A t the
end of the day, your enterprise network could make you tear
your hairs out ...
The rapid
development and acceptance of network technologies and applications
to gain a competitive advantage introduces significant traffic
management challenges. Keeping the network "up" is
no longer sufficient: the network must be an active component
in providing enterprise connectivity. Administrators must deliver
predictable and cost-effective performance levels for a diverse
set of corporate stakeholders. With organizations relying on
the Internet and corporate intranets to support core business
processes, network performance has become a bottomline business
metric. In addition, enterprise traffic issues may also impact
the integrity of the corporation's network security.
Without
consistent and reliable performance levels, the network cannot
provide the necessary infrastructure to deliver valuable information
to employees, suppliers, and customers. The result may be missed
business opportunities and lost revenues. The following are
a few examples of network-based performance problems and their
results:
- Customers
cannot access information on the company's web servers quickly
enough, resulting in lost business
- E1/64
kbps leased links are added to accommodate rising bandwidth
needs, but without a noticeable improvement in service
- Each
new network application results in a precipitous drop in performance
- Consolidation
of servers across the backbone results in performance degradation.
In addition
to causing serious business and productivity problems, enterprise
traffic issues may also impact the integrity of the corporation's
network security. All too often, when individual users become
frustrated with unreliable service, they attempt to establish
Internet connectivity outside the corporate infrastructure -
thereby compromising the enterprise security policy and putting
the entire network at risk. Enterprise traffic management is
an on-going challenge because it encompasses a number of variables.
Network
Performance Variables
Some of the variables that affect the performance of enterprise
networks include:
Criticality
Organizations depend on the corporate network to support core
business processes, such as accounting, sales, and operations.

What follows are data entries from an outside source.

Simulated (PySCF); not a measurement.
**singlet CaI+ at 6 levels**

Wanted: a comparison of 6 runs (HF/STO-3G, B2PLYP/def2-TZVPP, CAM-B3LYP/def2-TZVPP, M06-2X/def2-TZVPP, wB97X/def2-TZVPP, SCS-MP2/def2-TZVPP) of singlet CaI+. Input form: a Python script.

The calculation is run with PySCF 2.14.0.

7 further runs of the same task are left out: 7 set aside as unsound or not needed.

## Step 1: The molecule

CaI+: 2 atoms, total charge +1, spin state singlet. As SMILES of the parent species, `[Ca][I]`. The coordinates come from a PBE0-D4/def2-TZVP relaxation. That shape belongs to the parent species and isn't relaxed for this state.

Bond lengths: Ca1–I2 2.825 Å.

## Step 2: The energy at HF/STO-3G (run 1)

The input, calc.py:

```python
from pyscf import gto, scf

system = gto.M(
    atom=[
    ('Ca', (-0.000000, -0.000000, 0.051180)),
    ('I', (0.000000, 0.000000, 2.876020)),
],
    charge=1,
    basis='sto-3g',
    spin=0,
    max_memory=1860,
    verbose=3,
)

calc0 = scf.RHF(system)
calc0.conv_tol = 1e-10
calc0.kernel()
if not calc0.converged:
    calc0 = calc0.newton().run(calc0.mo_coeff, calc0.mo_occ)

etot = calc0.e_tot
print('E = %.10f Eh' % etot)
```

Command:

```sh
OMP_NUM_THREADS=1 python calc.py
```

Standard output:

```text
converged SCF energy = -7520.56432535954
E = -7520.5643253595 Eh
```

Poor network performance can cripple these processes, dramatically
affecting business productivity. Criticality is magnified as
network resources are extended to external users, through an
extranet or by using the Web as a vehicle for advertising, product
information, and direct sales. These scenarios bring many more
users into the enterprise network environment, placing additional
stress on network performance. More than just a measure of availability,
criticality today involves performance requirements such as
response times, file transfer times, and network latency.
Complexity
The deployment of intranets and extranets adds significant complexity
to enterprise networks. Network administrators must manage traffic
not only on the backbone and on internal network segments, but
also at WAN access points. Matching the data rates of local
area networks (e.g., Ethernet or Fast Ethernet) to the limited
capacity of a corporation's wide area connection introduces
a potential performance bottleneck. In addition, the growing
number of Internet-based applications and services creates additional
performance demands. The wide range of content importance requires
dynamic traffic management to balance conflicting demands and
ensure adequate levels of service.
Return on Investment (ROI)
Over the
last decade, corporations have made massive investments in network
infrastructures. As with any corporate resource, this investment
must be actively managed to capture its full benefit. By effectively
managing the performance of LAN and WAN infrastructures, organizations
not only can support critical applications, but also can extend
the life of the network and maximize ROI. It is important to
note that organizations should avoid a "design by hope"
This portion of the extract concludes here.